Friday, October 1, 2010

Stimulating the SF Core of the Brain

After a long stint reading 1920’s fantasy, returning to Olaf Stapledon was a breath of fresh air. I had previously read Last and First Men and Star Maker, and found them fascinating. Stapledon tosses off scenarios in a paragraph that other sf writers would build a novel out of. His vision of the very far future, both for humanity and the universe, was neither utopian nor dystopian but utterly captivating. In Star Maker he explored many different kinds of aliens, including sentient stars, which diversity was pretty rare for the 30’s. Most other stories of the time either didn’t have aliens or regarded them as objects of horror and killed them on sight.

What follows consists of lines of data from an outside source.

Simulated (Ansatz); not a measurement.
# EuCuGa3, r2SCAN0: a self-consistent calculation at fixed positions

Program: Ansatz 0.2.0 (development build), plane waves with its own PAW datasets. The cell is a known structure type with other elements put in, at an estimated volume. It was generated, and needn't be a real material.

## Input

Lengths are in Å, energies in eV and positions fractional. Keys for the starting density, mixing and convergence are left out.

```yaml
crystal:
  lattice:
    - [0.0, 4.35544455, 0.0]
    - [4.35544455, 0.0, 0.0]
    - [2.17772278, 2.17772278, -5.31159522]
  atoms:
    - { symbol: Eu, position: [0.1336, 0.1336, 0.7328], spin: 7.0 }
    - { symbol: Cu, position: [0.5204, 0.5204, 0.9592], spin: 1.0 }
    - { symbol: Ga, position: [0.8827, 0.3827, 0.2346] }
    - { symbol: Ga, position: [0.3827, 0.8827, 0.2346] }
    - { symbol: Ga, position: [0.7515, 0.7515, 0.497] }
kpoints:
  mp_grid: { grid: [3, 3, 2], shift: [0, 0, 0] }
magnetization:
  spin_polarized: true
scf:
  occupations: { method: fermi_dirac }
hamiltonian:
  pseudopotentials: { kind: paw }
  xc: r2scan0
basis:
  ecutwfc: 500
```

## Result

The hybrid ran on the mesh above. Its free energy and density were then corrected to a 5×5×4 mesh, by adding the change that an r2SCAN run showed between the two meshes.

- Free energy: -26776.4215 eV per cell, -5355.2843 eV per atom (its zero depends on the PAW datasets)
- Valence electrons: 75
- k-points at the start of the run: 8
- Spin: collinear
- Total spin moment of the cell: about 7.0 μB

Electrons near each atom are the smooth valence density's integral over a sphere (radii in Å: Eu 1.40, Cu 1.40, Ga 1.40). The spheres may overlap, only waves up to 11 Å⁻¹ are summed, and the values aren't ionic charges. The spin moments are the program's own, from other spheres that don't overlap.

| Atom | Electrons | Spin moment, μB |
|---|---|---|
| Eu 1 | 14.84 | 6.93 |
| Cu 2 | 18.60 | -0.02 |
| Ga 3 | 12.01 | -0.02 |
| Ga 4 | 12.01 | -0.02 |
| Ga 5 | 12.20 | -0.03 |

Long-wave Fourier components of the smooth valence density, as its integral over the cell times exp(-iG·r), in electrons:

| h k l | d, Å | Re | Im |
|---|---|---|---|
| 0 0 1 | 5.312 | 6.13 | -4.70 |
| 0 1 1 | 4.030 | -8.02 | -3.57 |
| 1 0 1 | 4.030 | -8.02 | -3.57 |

Odd John and Sirius are more intimate stories on smaller canvas. They both involve super-beings in contemporary times. Much like Gladiator by Philip Wylie, also written in the mid-1930’s, these supermen do not end well. Odd John is a human, but of a more advanced strain. He has a prolonged physical youth, but is mentally far advanced compared to those around him. He stays out of the limelight, using adult proxies for many of his activities. Eventually he is able to make telepathic contact with others like himself, and they form a colony on a remote island. Unfortunately they are eventually discovered by the British Navy. When the real world finally intrudes on their home, the super-beings decide to end themselves. There is consolation in the fact that none of them die alone, but it is a cold comfort.

Sirius frankly has an even harder time of it. He is a super-dog with human intelligence, the only one of his kind. The scientist who made him, while breeding other sheep dogs that were very smart, was never able able to replicate Sirius’ success. He is raised with the scientist’s family in Wales, again staying out of the limelight. He forms a close bond with the youngest daughter of the family, named Plaxy. He goes through many life stages: growing up and learning about the world, working as a sheep dog, going into a laboratory and learning about the larger world, and eventually running a farm more-or-less on his own. However, he loses many close friends and family in the WWII bombings of England. Finally the war-time tensions in his small town in Wales rise up against him, and he is hunted down. While he doesn’t die alone, his one small death feels more tragic and heart-breaking than that of Odd John’s colonists. They had foreknowledge and embraced their fate; Sirius still wanted to live. [By the way, I am a big ol’ softy dog person, so you can guess which narrative left me in tears.]

Stapledon thinks through these scenarios just as much as he did his far-flung futures. Odd John also goes through many stages as he progresses, systematically tackling and conquering one aspect of humanity after another. Sirius suffers constantly from his dog-like nature: his lack of hands, his lack of clear speech (only the scientist’s family can understand him easily), and his occasional return to a wolf-like nature in the Welsh hills. Stapledon also doesn’t blink when it comes to the sexuality of these isolated individuals. While leaving everything off-stage he makes it clear that incest and bestiality taboos are broken by these characters, and the out-of-wedlock sex hardly worth mentioning.

How do these stories hold up? Rather better than most sf of the time. While each covers two decades, and are firmly grounded in the world of the 1920’s-1940’s, their themes are universal. The characters remain interesting and sympathetic; their outsider perspective on the world gives us a chance to take a different look at things. I reserve the right to change my mind over time, but for now I’m willing to say that Stapledon is right up at the top of my list of favorite sf authors of all time. His stories have a density of ideas that reward re-reading and have in no way aged out. By focusing more on human universal questions he is timeless in a way that Hal Clements (to pick an author focused on science that may become dated) can’t be. While these stories are not known for their novelistic virtues (plotting and character aren’t the point here), there are moments of poetry in Stapledon’s work that accompany the sense of wonder of it all. And they are genuinely moving on an emotional level.

He writes straight to the core of what makes sf my favorite branch of literature, with its way of changing the way I perceive the world. While I am glad that the genre has progressed in the matter of those aforementioned novelistic values, Stapledon’s work still wends its electrodes into the sf-pleasure center of the brain--skipping elaborate preparations and getting straight to the Wonder.